2

TL;DR - BFT cluster with 4-5 notary nodes grinds to a halt when one replica is killed.

I ran the notary demo and the Raft cluster (with 3 notary nodes) behaved as expected - when I kill the leader, there's an election and the notary cluster continues to provide a reliable service.

I expect the same thing to happen when I run a BFT cluster (with 4 notary nodes) - killing one of the replicas should not stop the cluster from providing a reliable notary service. However, here is what happens:

1) Start the BFT notary cluster

2) I can notarise 10 transactions using gradlew samples:notary-demo:notarise

3) Stop one of the replicas in the cluster

4) Try to notarise 10 transactions using gradlew samples:notary-demo:notarise

5) Wait for a few minutes, nothing happens (transactions not notarised)

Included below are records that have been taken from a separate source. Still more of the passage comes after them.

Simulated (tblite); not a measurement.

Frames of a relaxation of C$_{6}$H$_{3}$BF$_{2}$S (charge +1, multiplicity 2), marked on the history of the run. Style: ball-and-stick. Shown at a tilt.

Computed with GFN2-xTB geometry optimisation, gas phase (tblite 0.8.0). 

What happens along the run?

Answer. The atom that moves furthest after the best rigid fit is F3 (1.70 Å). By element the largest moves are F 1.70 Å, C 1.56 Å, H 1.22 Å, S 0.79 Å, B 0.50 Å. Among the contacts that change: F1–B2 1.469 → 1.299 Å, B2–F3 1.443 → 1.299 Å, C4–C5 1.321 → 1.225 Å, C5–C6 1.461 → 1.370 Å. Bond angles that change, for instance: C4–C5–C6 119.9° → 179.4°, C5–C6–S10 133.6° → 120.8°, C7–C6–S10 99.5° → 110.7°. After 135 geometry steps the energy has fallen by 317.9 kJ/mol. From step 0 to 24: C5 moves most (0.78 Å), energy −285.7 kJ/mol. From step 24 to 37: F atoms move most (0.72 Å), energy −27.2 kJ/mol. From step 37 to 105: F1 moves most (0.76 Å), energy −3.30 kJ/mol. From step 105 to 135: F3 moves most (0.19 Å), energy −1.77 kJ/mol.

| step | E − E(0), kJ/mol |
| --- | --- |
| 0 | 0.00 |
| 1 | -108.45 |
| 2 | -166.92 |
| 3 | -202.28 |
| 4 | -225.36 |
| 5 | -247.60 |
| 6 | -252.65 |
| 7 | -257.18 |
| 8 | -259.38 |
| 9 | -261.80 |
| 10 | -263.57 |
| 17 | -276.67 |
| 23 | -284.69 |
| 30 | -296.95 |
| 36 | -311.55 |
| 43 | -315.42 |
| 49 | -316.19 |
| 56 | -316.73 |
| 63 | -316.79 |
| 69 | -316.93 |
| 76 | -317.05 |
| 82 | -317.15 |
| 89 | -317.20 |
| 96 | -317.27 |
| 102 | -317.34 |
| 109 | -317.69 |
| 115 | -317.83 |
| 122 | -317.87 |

6) All of the remaining replicas terminals keep filling with re-connecting to replica 1 at /127.0.0.1:11010

Just to be on the safe side, I decided to add another notary node to the cluster. However, nothing changes - there are 5 notary nodes and killing one of them makes the cluster grind to a halt.

I looked into how BFT SMaRt works, but as far as I can tell, it should be able to tolerate any failures (including crash-stop) as long as there are enough working replicas (N >= 3f + 1).

Is there something I'm missing here? Is the behaviour that I'm expecting unreasonable - BFT cluster with 4-5 notary nodes being able to tolerate 1 node dying? Or is that an issue with Corda?

qlfu_qlfu
  • 21
  • 2

1 Answers1

0

It's hard to know what the issue was in this case as there's not much information here, however the corda repo has updated this sample recently so it may be worth trying to revisit the project to see if it works correctly now.

Here's a link to the recent 4.5 release notary demo:

https://github.com/corda/corda/tree/release/os/4.5/samples/notary-demo

davidawad
  • 1,023
  • 11
  • 20